The Supreme Court has made the decision (still subject to reconsideration) that indeed there was copying and that there was no perfect and meticulous attribution to the author of copied materials. But the Court concluded that there was no reprehensible act. Why? “On occasions judges and justices have mistakenly cited the wrong sources, failed to use quotation marks, inadvertently omitted necessary information from footnotes or endnotes. But these do not, in every case, amount to misconduct. Only errors that are tainted with fraud, corruption, or malice are subject of disciplinary action.”

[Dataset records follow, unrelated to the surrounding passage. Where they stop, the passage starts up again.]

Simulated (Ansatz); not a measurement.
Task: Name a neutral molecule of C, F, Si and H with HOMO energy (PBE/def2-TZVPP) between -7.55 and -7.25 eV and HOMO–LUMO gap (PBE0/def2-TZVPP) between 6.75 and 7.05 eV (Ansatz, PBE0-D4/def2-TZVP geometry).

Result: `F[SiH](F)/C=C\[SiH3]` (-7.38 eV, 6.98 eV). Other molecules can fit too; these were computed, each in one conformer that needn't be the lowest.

Was the Court saying something new when it said, in the context of the plagiarism case, that only errors that are tainted with fraud, corruption, or malice are subject of disciplinary action? In support of this statement the Court cited two earlier decisions involving lower court judges. Neither of them, however, was about plagiarism.
However, should intention be central to plagiarism? In a collection of essays entitled Copyright and Piracy: an Interdisciplinary Critique, (Cambridge University Press), an article entitled “Inspiration or infringement: the plagiarist in court,” the author makes this comparison between infringement of copyright and plagiarism: “. . . the question of intention is irrelevant to a charge of copyright infringement, but its role in relation to plagiarism is less clear. Copyright infringement, in its civil form, is a strict liability offense. . . . . In the case of plagiarism, by contrast, Randall asserts, ‘Identifying plagiarism entails ascribing to an agent a series of guilty or fraudulent intentions, the necessity to show intent, in order to establish guilt, or at least degrees of it, is by far the most important of all criteria for establishing plagiarism.’ Intention is relevant not just in the sense that the copying is deliberate, but also in terms of a further intention, sometimes referred to in criminal law as an ulterior intent, to claim the credit by passing the work as one’s own.”
But is intent always required? The author goes on to add: “While some institutional statements explicitly includes unintentional copying and non-attribution within their definition of plagiarism, the centrality of the element of deceit or bad faith suggests that, at least outside the academic sphere (where, as Groom observes, the concern is really with cheating rather than plagiarism in its literary or artistic context) intention should be key to a charge of plagiarism.”
Outside the academic sphere! This perhaps should assuage the fear of those in the academic world that the Supreme Court’s definition of plagiarism in the case might be extended to the academe. As one Federal court decision put it: “Please note that, while not all academic infractions involve fraud, all are violations of the University's standards and will normally result in disciplinary penalties.”
I might also add another quotation from the article I cited above. “In her book Pragmatic Plagiarism, Marilyn Randall identifies plagiarism as a pragmatic, rather than a textual category, meaning it is principally determined by a wide-variety of extra-textual criteria that constitute the aesthetic., institutional and cultural contexts of production and reception of the work.”
For this reason, it seems to me that it should be no surprise if scholastic plagiarism should be treated differently from judicial plagiarism.
Where then does this leave us as far as the Supreme Court case is concerned? What will the final outcome be?
First, I do not think that the Court will change its mind about the centrality of intention in judicial plagiarism.
However, I would not be surprised, but would be pleased, should the Supreme Court clearly state that what has been said about judicial plagiarism is not meant to apply to the academic sphere. This hopefully would assuage the concern of people in the academe. They can continue to penalize both intentional and unintentional plagiarism.
Second, I do not see how the Court can avoid saying that there was copying both of “ideas” and of “expression.” The evidence of borrowing is just too obvious.
Third, will the Court maintain its original position that in the case of Justice del Castillo, copying notwithstanding, there was no malicious intent? As the Court already said, “The passing off of the work of another as one’s own is thus an indispensable element of plagiarism.” Was this indispensable element present in what the Justice did?
The pleadings of both parties in this case will be making meticulous inquiry into whether the failure to make attribution or full attribution, (detailed in Justice Sereno’s dissent) or the manner or circumstances of the failure of attribution (described in the Per curiam opinion), amounted or not to intent to pass off what was copied as one’s own. I will await the Court’s final judgment.